How restorative justice has helped other victims locally…
Some of the victims who have participated in Restorative Approaches in County Durham and Darlington felt empowered to share their story, to help others gain the confidence to consider Restorative Justice for themselves.
Case study videos from local residents
Case study 1:
80 year old woman endures repeated abuse from drunken resident, Darlington
We received a referral regarding an 80 year old lady in a sheltered accommodation scheme. For a long time she felt fearful and intimidated by the behaviour of a 75 year old resident, who was regularly rude and abusive toward her while under the influence of alcohol. The situation peaked when one day he lashed out to try and hit her. Our facilitators arranged for the two to meet in a safe environment in order to communicate and reach an understanding.
Case study 2:
Female runner assaulted by male moped driver, Darlington
Tracy used to suffer from depression. She had had problems within her family, especially with her sister. She found that running was a great stress reliever, and lifted her depression, enabling her to maintain better relationships.
At the time of the incident which led to our involvement, she was working as a bus driver and used to run home after parking up her bus at the end of her shift, a distance of around 3 miles.

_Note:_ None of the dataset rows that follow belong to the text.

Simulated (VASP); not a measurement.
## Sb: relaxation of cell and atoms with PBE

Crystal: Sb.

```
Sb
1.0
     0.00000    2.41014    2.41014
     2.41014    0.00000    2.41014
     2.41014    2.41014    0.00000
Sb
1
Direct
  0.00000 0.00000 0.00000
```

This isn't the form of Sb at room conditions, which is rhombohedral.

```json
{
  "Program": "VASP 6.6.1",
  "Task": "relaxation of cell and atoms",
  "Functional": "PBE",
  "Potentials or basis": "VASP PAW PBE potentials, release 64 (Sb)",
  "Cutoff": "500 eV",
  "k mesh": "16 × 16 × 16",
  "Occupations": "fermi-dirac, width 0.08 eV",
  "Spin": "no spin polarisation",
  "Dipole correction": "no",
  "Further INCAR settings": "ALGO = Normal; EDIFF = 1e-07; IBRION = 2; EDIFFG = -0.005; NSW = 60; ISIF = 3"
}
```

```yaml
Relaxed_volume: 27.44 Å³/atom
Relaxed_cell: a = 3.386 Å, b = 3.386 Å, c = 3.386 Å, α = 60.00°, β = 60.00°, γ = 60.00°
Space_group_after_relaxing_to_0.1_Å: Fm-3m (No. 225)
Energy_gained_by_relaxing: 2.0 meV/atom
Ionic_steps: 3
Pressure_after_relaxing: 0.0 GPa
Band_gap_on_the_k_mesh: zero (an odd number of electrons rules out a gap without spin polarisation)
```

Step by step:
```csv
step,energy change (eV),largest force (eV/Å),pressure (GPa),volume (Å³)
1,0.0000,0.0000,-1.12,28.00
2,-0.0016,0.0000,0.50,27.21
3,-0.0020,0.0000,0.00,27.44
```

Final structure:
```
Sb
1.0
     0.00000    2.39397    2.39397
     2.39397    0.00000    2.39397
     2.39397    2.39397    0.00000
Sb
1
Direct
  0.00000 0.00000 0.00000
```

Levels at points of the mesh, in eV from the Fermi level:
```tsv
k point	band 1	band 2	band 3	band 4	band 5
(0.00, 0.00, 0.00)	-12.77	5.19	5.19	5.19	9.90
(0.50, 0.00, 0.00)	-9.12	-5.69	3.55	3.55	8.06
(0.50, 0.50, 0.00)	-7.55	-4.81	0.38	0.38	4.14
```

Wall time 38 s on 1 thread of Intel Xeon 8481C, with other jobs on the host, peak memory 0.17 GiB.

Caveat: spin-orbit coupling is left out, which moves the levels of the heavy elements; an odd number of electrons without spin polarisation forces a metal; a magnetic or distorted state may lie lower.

One day as she was running past the entrance to a supermarket car park, she was involved in an altercation with the driver of a moped, who thought she should have stopped and given way to him. Shaken by the exchange, she walked across the road into a coffee shop where she knew a friend of hers worked. Without realising it, the moped driver had followed her across the road, and then proceeded to assault her by hitting her hard in the face. He then sped away before she had time to take down his number plate.
Case study 3:
Multiple assault victim turns Restorative Hub volunteer
In the space of less than a month the Restorative Hub received two referrals following assault, each with a different perpetrator, but with the same victim. Both assaults were committed by young men under the influence of alcohol. The victim bore no grudge and said he had been young himself and understood that some people can become aggressive when they drink too much.
Case study 4:
Knifepoint robber jailed for 5 years for targeting lone woman on unlit path
Joanne Bainbridge met her attacker after he changed his plea to guilty some 10 months after the offence took place. Joanne’s life was turned upside down after she was robbed for her handbag as she walked to work in the early hours of the morning. She found the courage to hold her attacker to account when she met him in prison as he was serving remand, awaiting sentence. Joanne found that the RJ opportunity helped her to regain control of what happened to her and have her voice heard in Court.
Case study 5:
Burglary victim was one of the first victims to meet his offender as part of the pre-sentence opportunity
The victim explained that at the time the offence took place, the couple were in the process of moving houses. He described it as an ‘exciting time’ because they were keen to move from the area and start a new life together. He said that on the day of the offence, he went to the property to move the last few items to his new address and was shocked to discover that the house had been broken into. The whole experience left him and his partner feeling ‘frightened’ and ‘annoyed’.
Case study 6:
A pensioner robbed at knifepoint in her own home told her attacker “I will no longer be your victim” when she met him in prison, before he was sentenced
A 66 year old woman who was robbed at knifepoint as she returned home having completed a volunteer shift, met with her attacker in prison as part of the pre-sentence opportunity. She found the meeting a positive experience and was grateful for the opportunity to speak to her attacker to ask him certain questions which were playing on her mind. Following the prison meeting, she was able to stand up in Court at the sentence hearing and read out her own Victim Personal Statement. Although she accepted his apology, she told him ‘sorry isn’t enough’ and hopes he uses his 10 year prison sentence to equip himself to make the right choices in future upon his release..
Case study 7:
Parents of vulnerable victims have their voices heard after the care worker stole thousands from vulnerable people with severe learning disabilities
Elderly parents participated in a Restorative Justice intervention on behalf of their sons after they felt completely betrayed by the former Care Home Manager with whom they had developed a trusting relationship. The parents opted to have indirect communication with the offender rather than a full face to face meeting in which they were able to ask questions of the offender and explain how the betrayal had affected their lives.